Gilles v. Garland

KAREN NELSON MOORE, Circuit Judge,

concurring in the judgment.

I concur in the judgment of the majority opinion because I agree that the questions of fact surrounding the content and parameters of Miami University’s ill-defined speech policy require us to reverse the district court’s dismissal of this case pursuant to Federal Rule of Civil Procedure 12(b)(6). I write separately because I believe that the majority opinion decides more than is necessary or advisable in reviewing the grant of Miami University’s motion to dismiss.

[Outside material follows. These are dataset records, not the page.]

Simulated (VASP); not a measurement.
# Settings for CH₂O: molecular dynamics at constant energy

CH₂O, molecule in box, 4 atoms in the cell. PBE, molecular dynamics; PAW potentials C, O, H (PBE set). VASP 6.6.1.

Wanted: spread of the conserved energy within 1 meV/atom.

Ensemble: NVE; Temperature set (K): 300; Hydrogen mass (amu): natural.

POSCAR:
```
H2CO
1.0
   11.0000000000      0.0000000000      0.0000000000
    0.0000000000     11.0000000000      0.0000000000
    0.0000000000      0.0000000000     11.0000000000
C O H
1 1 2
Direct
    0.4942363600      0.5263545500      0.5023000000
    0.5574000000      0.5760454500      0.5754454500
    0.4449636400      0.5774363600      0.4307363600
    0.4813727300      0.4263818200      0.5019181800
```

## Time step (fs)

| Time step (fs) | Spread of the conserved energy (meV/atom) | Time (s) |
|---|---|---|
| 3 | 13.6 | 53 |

The majority opinion holds that the district court did not err in determining that the open areas at Miami University constitute limited public fora. I believe that it is not necessary for us to reach this holding and that doing so requires glossing over complex, mixed questions of law and fact that are better considered once the record in this case is developed. The majority does not address the distinction between a limited public forum, also known as a limited designated public forum, and a designated public forum, also known as a true or unlimited designated public forum. The Fifth Circuit has explained that “the Supreme Court at one time ‘referred to limited public forums as being a subcategory within a designated public forum’, but had more recently ‘used the phrase limited public forum to describe a type of nonpublic forum of limited open access.’ ” Justice For All v. Faulkner, 410 F.3d 760, n. 6 (5th Cir.2005) (quoting Chiu v. Plano Indep. Sch. Dist., 260 F.3d 330, 346 n. 10 (5th Cir.2001)). The Eighth Circuit conducts a similar analysis, explaining that a limited public forum is open to certain categories of speakers and subjects while a designated public forum is not similarly limited. Bowman v. White, 444 F.3d 967, 976 (8th Cir.2006). The distinction is important because our sister circuits have held that restrictions on speech in a limited public forum are allowed if they are content-neutral and reasonable, while restrictions in a designated public forum must be analyzed under the strict-scrutiny standard. Id.; see also Justice For All, 410 F.3d at 765-66. Dicta in one of our own prior opinions did not delineate any distinction between a limited public forum and a designated public forum, but the decision involved the forum analysis applicable to a student yearbook and not the open areas of the physical university campus. Kin*514caid v. Gibson, 236 F.3d 342, 348 (6th Cir.2001). We have yet to decide whether open campus areas may constitute either a designated or limited public forum and whether the distinction bears consequences for the constitutionality of speech restrictions.

The majority is correct that the clear weight of authority rejects the notion that open areas on university campuses are traditional public fora. The majority slights the fact, however, that our sister circuits have taken varying approaches to determining exactly what kind of fora these campus areas constitute. Only the Fourth Circuit has held that open areas on a university campus amount to a limited public forum, in which restrictions on the class of “external” speakers are subject to the deferential standard requiring only that the restrictions are content-neutral and reasonable. Am. Civil. Liberties Union v. Mote, 423 F.3d 438, 444-445 (4th Cir.2005). The Fifth and Eighth Circuits have held that open areas on university campuses are designated public fora, in which restrictions on speech are subject to strict scrutiny. Justice For All, 410 F.3d at 769; Bowman, 444 F.3d at 976-80. Finally, while the Seventh Circuit has explained that the First Amendment does not require a public university to invite the same James Gilíes who is the plaintiff in this case to give a talk on campus, the Seventh Circuit has rejected forum analysis as the correct approach to resolving the legal issue. Gilles v. Blanchard, 477 F.3d 466, 473-74 (7th Cir.2007).

Answering the question whether the campus areas at issue in this case constitutes a designated public forum, limited public forum, or neither, involves a factual as well as legal analysis. Nathan W. Kellum, If It Looks Like a Duck ... Traditional Public Forum Status of Open Areas on Public University Campuses, 33 Hastings Const. L. Q. 1., 35-36 (2005). I believe that it would be prudent to hold now that the questions regarding the nature of Miami University’s speech policy make it inadvisable to dismiss the case and to refrain from determining the forum status of the relevant campus areas at this early stage of litigation before the record is further developed.